Alice Murtos, partner at Sutherland Asbill & Brennan LLP explains, “Up to this point, plan sponsors have been required to attempt to recover overpayments from participants, a significant financial burden in some cases. The IRS has clarified that plan sponsors do not have to seek repayment in all cases if they are willing to undertake a more appropriate correction, such as making a corrective contribution to the plan or adopt a retroactive amendment.”

The revenue procedure also allows for excess annual additions under IRS Code Section 415(c) may now be “self-corrected” by distributing excess amounts no later than 9 1/2 months after the plan’s limitation year. Currently excess annual additions must be distributed within 2 1/2 months after the plan’s limitation year.

Revenue Procedure 2015-28 includes new safe harbor methods for correcting elective deferral failures. “Rather than requiring plan sponsors to make up 50% of a participant’s missed deferrals, the new correction methods allow plan sponsors to correct certain short-term failures without making any contribution for missed deferrals, and certain longer-term elective failures by making a corrective contribution of 25% of a participant’s missed deferrals,” says Brenna M. Clark, associate at Sutherland Asbill & Brennan LLP. “The plan sponsor will still have to make up any missed matching contributions, regardless of the length of the failure.”

The new, less expensive method for correcting automatic enrollment failures is similar. Plan sponsors may be able to make corrections without making any contribution for missed deferrals. Ability to do so will depend on when the failure is discovered and corrected, and the sponsor will still have to make up missed matching contributions, Clark says.

She adds that plan sponsors are incentivized to review their plan administration and make necessary corrections, as VCP filing fees have been reduced for the more common required minimum distribution and loan errors.

“The updates to the EPCRS set in Revenue Procedure 2015-28 are great news for both plan sponsors and advisers,” says Jamie Kertis, retirement plan specialist, Grinkmeyer Leonard Financial. She notes that it eases the administrative burden of adding automatic enrollment.

Kertis observes a trend where plan sponsors add automatic enrollment because they care about the retirement readiness of their employees and want to do what they can to encourage participation. In cases where sponsors do not choose automatic enrollment, the feeling of responsibility to encourage retirement readiness persists, however the sponsor is weary of the cost and time burden associated with potentially operating the provision incorrectly. “The update to EPCRS should go a long way in helping those cautious plan sponsors make the decision to go forward with adding automatic enrollment,” she contends.

With regard to Revenue Procedure 2015-27, Kertis believes plan sponsors will be encouraged to complete VCP for mistakes. She says the update should help plan sponsors whose recordkeeping or payroll system failed them when determining the 415(c) limits, adding that the 9 1/2-month correction time frame should ease some of that burden.

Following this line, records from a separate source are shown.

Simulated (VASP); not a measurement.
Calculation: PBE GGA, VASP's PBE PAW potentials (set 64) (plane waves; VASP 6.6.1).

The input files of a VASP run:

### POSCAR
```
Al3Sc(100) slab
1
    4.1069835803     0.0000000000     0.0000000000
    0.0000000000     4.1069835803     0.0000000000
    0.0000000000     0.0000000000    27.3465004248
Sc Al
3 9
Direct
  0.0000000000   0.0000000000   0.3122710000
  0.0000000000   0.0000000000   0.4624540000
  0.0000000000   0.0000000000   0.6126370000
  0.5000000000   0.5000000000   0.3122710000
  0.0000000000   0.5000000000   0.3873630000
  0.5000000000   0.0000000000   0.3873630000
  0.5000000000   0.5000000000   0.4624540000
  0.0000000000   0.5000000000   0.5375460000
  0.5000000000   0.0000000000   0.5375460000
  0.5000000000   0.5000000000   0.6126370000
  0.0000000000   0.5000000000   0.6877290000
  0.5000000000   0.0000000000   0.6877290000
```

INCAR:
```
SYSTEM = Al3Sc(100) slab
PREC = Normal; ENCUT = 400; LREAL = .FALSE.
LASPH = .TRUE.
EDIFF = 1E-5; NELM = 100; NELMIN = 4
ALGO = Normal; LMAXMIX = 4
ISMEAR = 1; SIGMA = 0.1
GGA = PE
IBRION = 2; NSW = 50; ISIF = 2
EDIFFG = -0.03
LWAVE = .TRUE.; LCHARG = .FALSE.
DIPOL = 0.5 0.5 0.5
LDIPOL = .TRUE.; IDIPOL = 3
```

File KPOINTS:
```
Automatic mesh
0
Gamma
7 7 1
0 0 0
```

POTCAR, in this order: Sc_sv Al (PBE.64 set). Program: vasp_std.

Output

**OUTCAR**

With a word of caution, Kertis reveals she would have liked to see additional leeway in Revenue Procedure 2015-28 with reference to the employer match. “There will still be an administrative time cost and financial impact to requiring a plan to make up the missed match for the period of time the deferral was not withheld,” she explains. “In a time where we are finally starting to see employer matches return, I do not like to see any regulation that discourages the use of an employer match.”